“She wants what she wants, when she wants it . . .” I counted no fewer than eight separate mentions of this supposedly shopper-centric mantra during presentations at the show and many more in various releases and stories before and since. It seems that ever since "multi-channel," “mobile” and “digital” entered the retail vernacular, retailers have decided that they are there to do shoppers' bidding (and that none of them are doing a particularly good job of it). To me, HSN's CEO, Mindy Grossman provided a welcome pause in the midst of all those passive protestations when she said “. . . not just giving them what they want, but giving them what they might want next – that’s the vision" during the closing Super Session.
Wanted: Shiny objects!
Hear, hear! If retailers' visions are guided by customers’ whims, they’ll all be running around crazily serving up the same stuff, and perhaps disappointing customers in the process. After all, do smart phones and the Internet really make shoppers “smarter than ever” (another popular mantra), or do they just create too many choices or, at the opposite extreme, enable everyone to fixate on the preferences they already had?
“If I’d asked them what they wanted, they would have said, ‘A faster horse.’” That’s a quote from a retailer from the past, Henry Ford, but I think it’s a timely reminder.
Any half-day unintentionally spent with HSN (guilty as charged) will tell you that retail is at its most compelling when it is creating desire, not just chasing demand (and that demand, when made visible to customers, can drive desire to even greater heights).

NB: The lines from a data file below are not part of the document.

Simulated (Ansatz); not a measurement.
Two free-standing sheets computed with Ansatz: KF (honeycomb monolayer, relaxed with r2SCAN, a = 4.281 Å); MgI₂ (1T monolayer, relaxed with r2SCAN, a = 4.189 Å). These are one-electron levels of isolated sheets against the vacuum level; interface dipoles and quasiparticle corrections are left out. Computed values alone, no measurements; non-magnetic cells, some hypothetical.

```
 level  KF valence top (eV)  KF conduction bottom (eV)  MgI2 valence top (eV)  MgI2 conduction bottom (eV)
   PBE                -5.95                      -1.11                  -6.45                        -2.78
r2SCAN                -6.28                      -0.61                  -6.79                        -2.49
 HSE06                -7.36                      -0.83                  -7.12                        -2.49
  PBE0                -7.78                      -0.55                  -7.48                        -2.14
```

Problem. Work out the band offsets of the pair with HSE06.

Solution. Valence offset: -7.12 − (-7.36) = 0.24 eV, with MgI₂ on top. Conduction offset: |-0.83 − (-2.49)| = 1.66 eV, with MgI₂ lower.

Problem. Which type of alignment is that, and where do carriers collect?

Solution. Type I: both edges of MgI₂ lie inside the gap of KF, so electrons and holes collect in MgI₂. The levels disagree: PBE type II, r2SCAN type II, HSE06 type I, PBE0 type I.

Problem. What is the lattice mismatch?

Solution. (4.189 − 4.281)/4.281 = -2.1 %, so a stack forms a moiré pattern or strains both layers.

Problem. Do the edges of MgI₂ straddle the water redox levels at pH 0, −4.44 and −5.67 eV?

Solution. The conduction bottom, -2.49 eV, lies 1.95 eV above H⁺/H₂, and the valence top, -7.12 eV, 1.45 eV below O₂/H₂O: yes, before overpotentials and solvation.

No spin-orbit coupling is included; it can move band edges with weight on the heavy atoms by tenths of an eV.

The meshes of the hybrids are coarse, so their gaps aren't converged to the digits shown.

The term “predictive” came up more than once during the show – retailers are proactively executing against their predictions by, for example, creating shopping lists and issuing coupons based on consumer purchase history. Okay, fine, but to me, retailers, now more than ever, must pave a path to what's next rather than just extrapolating what's now.
I'll leave with one more mantra: “The shopper is in charge.” Power doesn't corrupt, it reveals, and if the retailer-as-enabler movement gains strength, retailers will find that “the customer who is always in charge” will become the customer who is most entitled and in the end, probably the least satisfied.